The Indian quicks' unmatched success in the campaign stands as the primary reason behind the team's unprecedented run. 

Aratrick Mondal Aratrick Mondal
New Delhi Published on: November 18, 2019 16:32 IST
Indian pacers, Mohammed Shami, Jasprit Bumrah, Ishant Sharma
Image Source : GETTY

Mohammed Shami and Jasprit Bumrah of India chat during day four of the Third Test match in the series between Australia and India at Melbourne


Exactly a month back, Brian Lara, in awe of India's pace attack against West Indies and South Africa, said that their formidability were reminiscent of the fearsome fast-bowling attack of the Windies side in the '80s and '90s. Earlier on Sunday, former India captain Sunil Gavaskar, who did face some of those legendary pacers in his glorious 16-year-long Test career, too drew a similarity in the two attacks. And a few minutes later, captain Virat Kohli hailed his new weaponry as a "dream bowling combination for any skipper".

Team India have raked up 300 points in just six Tests in World Test Championships, 240 more than the second-placed team and 68 more than all teams combined. India have taken 20 wickets in all the Tests they have played as part of World Test Championship with the pacers bagging 60.8 per cent of those dismissals (73). Even though the batters notched up big hundreds, the bowlers outperformed them even under unfavourable conditions. The pacers were at their impressive best in the South Africa series where they comprehensively outbowled their South African counterparts.

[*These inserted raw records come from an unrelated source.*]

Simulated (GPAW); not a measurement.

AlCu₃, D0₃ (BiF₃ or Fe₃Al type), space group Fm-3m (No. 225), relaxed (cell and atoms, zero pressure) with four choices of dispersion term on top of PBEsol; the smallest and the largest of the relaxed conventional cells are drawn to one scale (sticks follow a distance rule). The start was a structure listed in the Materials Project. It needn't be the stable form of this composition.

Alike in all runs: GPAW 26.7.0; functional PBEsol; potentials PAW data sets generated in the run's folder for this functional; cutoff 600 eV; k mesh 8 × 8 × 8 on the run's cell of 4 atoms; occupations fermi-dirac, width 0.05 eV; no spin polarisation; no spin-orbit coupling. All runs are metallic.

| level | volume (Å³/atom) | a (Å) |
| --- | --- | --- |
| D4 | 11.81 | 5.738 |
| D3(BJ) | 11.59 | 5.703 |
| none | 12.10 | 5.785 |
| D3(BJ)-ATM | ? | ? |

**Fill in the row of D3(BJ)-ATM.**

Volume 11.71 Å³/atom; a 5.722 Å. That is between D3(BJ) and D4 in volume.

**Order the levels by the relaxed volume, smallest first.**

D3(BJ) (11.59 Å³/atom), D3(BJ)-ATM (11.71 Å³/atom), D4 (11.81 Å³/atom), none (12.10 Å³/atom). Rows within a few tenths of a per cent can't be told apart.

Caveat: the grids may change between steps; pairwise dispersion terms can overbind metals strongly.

The Indian quicks' unmatched success in the campaign stands as the primary reason behind the team's unprecedented run. "Ours is an extremely skilled bowling attack. If you can bring in a lot of discipline into the skill, that makes them perform well time and again," India's bowling coach Bharat Arun explained in the post-match presser following India's victory in the first Test against Bangladesh.

The rise in dominance of India's pace attack has been the highlight of Virat Kohli's captaincy. While the first half of his captaincy, until the end of their home season, witnessed the rise of Ravichandran Ashwin and Ravindra Jadeja, the second half saw India emerging as a pace powerhouse, one that Kohli had always dreamt of. And it has been this pace unit that has resulted in India's win-loss ratio being around 3:1 and a win percentage of 61.53 -- the third-best among skippers who have led their respective team in 40 or more Tests.

Change in dominance under Kohli's captaincy

  Type Matches Wickets Average SR % of wickets
2014 to Dec 2018 Pacers 32 187 32.74 62.4 34.1
Spinners 32 360 24.13 52.2 65.81
Jan 2018 till date Pacers 20 247 21.59 44 67.85
Spinners 20 117 27.87 59.9 32.14


Kohli has led India in 18 Test series since taking over the captaincy duties in December 2014 and the bowling unit has averaged 25.94 -- the best for any Test side within the time frame. While at home they averaged a tad below 25 (24.60) with the bowlers bagging all 20 wickets in 19 out of 28 matches, their average stood at 27.30 under overseas conditions with the unit picking all 20 wickets on 18 occasions (10 of which were in SENA countries) out of the total 25 Tests.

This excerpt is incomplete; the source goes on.